I got to Gambrill State Park a couple minutes before the gates were opened at 5:45am. I was unsure how quickly the lot would fill up so didn’t want to risk having to park in an overflow section. After nabbing one of the first parking spots, I had plenty of time before the 7:30am start to prep myself for a long day in the woods. The weather on High Knob was absolutely perfect with low-70s temps and a light breeze. The weather gods may have been teasing us, but I was willing to enjoy it while it lasted and not worry about what the day would bring.

RD Kevin Sayers pre-race announcements. With only about 150 starters, he didn’t really need the megaphone.

The pre-race briefing started at 7:15am and went over a couple last minute details. The course is on an established trail with blue blazes so there were no additional markings outside the first/last half mile, which had blue ribbons. It was also announced that this was the last year for race to be run in this direction due to the difficulty of reserving the Tea Room. The RD highlighted a couple runners who had 15 and 10 finishes before shouting 123go. After a couple seconds, he had to elaborate that the race had just begun and we should probably start running.

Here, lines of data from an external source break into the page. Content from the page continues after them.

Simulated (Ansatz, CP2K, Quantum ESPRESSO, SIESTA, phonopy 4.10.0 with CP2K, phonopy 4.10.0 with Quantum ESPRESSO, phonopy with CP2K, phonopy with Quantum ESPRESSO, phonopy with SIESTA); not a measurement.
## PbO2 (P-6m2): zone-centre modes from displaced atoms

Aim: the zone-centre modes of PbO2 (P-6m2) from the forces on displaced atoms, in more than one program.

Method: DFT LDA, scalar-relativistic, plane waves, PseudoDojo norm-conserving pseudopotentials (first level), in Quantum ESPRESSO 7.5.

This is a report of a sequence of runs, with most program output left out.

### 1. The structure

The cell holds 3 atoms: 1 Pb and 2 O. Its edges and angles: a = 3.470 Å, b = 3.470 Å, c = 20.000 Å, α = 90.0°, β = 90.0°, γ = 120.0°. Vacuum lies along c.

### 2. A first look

The conga line through some tight trails in the first quarter mile.

My plan was to run a quick pace around the parking lot to position myself towards the front before hitting the single track trail. Unfortunately, I wasn’t “feeling it” so had to slow to a walk on a very slight incline as other runners streamed past me. I also noticed that the temperatures went from perfect to fairly hot within about 5 minutes time. Not an auspicious start to my race.

Some trail signs can be very helpful. This one showing you how far till the turnaround? Not so much.

I ended up running with Dave on the first descent, who I met earlier this year at Phunt. It was fun to chat with him over the first couple miles about race strategies and how we got started in this ridiculous sport. Eventually I had to peel off about mile 4 to use the little boy’s tree (well hydrated to start the race – check).

Plenty of rocks to keep you on your toes though fairly typical for the region.

Throughout this section, my left hamstring was tight and bothering me. This has been a recurring issue for my last couple races. It typically loosens up so I wasn’t too worried. I’m not sure, but maybe it’s just my body’s way of forcing me to slow down to start these endeavors. Goodness knows I can’t seem to do this consciously most of the time.

The sign announcing your arrival into the first aid station. A welcome sight.

I finally started feeling good about mile 5 and started pushing a bit to bank some time on the cutoffs. I knew I had 9 hours and 15 minutes, but never got around to calculating the average pace needed since I’ve never taken anywhere near that long to run a 50K. Apparently, the math works out to a 16:45 pace.

Not sure how I missed this left turn, but I did. I hate being a statistic.

The RD claims that 60% of runners get off course at least once during the race. Well, this happened to me right after the first aid station. I turned this corner and started wondering if I was still on course or not. I knew there were 2 runners right behind me and when I didn’t see them after a couple seconds, I realized I must have missed a turn. After retracing my steps for 2 minutes, I turned a corner and saw runners making a left turn that I had missed. No harm, no foul.

Short little driveway section heading into the second aid station.

After 10 miles, I glanced at my Garmin and saw that I was averaging a 13.5 minute pace. I’m now trying to figure out how much buffer I have and guesstimate I’ve got about 35 minutes at this point (ultra-brain, close enough). This was enough for me to back off the effort. It was 10am and things were starting to get a little hot. There was no point in pushing myself into the red. A side benefit is this would allow me to better enjoy the gorgeous trails.

Third aid station was “unofficially” located about 2 miles from the turnaround.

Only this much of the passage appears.